On New Year’s Day in 1995, an 80-foot wall of water hammered into a gas platform off the coast of Norway in the North Sea. As with most rogue waves, it rolled through the open ocean unaccompanied and under the radar. It was a singular monster. No other waves of its size followed, and no warning preceded its impressive crest. Named the Draupner wave after the gas platform it struck, it became the first scientifically confirmed rogue wave in history, corroborating hundreds of years of maritime lore.
“It confirmed what seafarers had described for centuries,” said Francesco Fedele, an engineering professor at Georgia, in a statement. “For a long time, we thought this was just a myth.”
In the intervening decades, the Draupner wave and other rogues became the subject of much speculation and scientific analysis. No one really understood what mysterious forces drove such exotic leviathans of the deep to form. Rogue waves often appear during severe storms. But the data scientists collected about them did not present any clear answers about their origins, making them difficult to forecast and dangerous for ships and their crews, many of which have been lost to rogue wave strikes.
Rogue waves are part of the ocean’s language.

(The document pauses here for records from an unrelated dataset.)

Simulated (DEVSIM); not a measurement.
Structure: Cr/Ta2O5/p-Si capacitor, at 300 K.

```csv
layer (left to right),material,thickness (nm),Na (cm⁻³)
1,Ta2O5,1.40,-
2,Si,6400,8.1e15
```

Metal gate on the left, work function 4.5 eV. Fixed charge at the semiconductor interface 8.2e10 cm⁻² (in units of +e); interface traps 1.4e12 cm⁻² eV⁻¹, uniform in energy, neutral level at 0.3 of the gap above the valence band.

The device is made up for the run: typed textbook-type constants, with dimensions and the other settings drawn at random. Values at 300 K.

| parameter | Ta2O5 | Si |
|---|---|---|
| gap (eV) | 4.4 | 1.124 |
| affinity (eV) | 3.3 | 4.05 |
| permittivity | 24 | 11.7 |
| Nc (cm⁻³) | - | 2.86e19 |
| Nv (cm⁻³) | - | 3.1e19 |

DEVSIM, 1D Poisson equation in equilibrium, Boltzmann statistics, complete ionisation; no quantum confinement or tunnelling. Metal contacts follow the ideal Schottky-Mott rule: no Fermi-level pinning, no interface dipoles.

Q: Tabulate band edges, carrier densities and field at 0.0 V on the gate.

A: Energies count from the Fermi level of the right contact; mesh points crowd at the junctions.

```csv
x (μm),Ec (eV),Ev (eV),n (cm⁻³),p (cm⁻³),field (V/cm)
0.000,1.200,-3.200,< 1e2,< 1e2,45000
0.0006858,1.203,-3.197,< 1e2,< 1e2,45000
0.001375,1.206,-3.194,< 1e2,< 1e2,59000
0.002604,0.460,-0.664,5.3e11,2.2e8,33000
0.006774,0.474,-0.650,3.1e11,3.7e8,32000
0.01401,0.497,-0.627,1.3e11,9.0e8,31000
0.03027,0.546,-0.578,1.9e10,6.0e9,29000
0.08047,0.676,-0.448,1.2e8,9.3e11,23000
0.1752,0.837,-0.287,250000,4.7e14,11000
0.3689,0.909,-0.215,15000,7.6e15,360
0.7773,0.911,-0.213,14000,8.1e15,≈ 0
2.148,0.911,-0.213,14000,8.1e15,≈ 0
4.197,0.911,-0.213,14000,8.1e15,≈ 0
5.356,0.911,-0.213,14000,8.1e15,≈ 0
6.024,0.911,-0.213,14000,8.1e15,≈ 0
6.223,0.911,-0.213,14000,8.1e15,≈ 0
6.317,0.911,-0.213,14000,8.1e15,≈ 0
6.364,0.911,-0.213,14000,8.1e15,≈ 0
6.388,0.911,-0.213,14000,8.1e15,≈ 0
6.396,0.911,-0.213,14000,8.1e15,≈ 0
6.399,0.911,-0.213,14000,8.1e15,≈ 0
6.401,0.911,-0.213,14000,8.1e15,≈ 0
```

Scientists have generally assumed extraordinary forces must drive such extraordinary waves, and have gone to great lengths to identify these forces. The dominant theory attributed them to so-called “modulational instability”—small changes in spacing and timing of waves. But Fedele and a team of researchers studied 18 years of data from the North Sea and discovered that, in fact, two natural ocean wave processes conspire to generate rogue waves. First, several large waves line up and amplify each other. Second, natural wave effects stretch the shape in a nonlinear way, increasing the size by an additional 15 to 20 percent. Together, these two processes can produce a single massive mountain of water.
According to Fedele, rogue waves result from natural ocean dynamics—they are not exceptions to them. “This is the most definitive, real-world evidence to date,” added Fedele, who has long been skeptical of traditional explanations for rogue waves. The team reported their findings in Scientific Reports. Now the researchers hope to build models that could one day be used to forecast these dangerous outliers.
The data the scientists collected included 27,500 wave records, which consisted of 30 minutes of recordings of height, frequency, and direction, the most comprehensive dataset of its kind. Each rogue wave carries a kind of fingerprint, said Fedele. The dynamics of the ocean waves that precede and follow the peak can reveal how it formed. He is now using machine learning to comb through decades of data to help perfect forecasting models to protect ships and crews from future rogue wave disasters.
“Rogue waves are, simply, a bad day at sea,” Fedele said. “They are extreme events, but they’re part of the ocean’s language. We’re just finally learning how to listen.”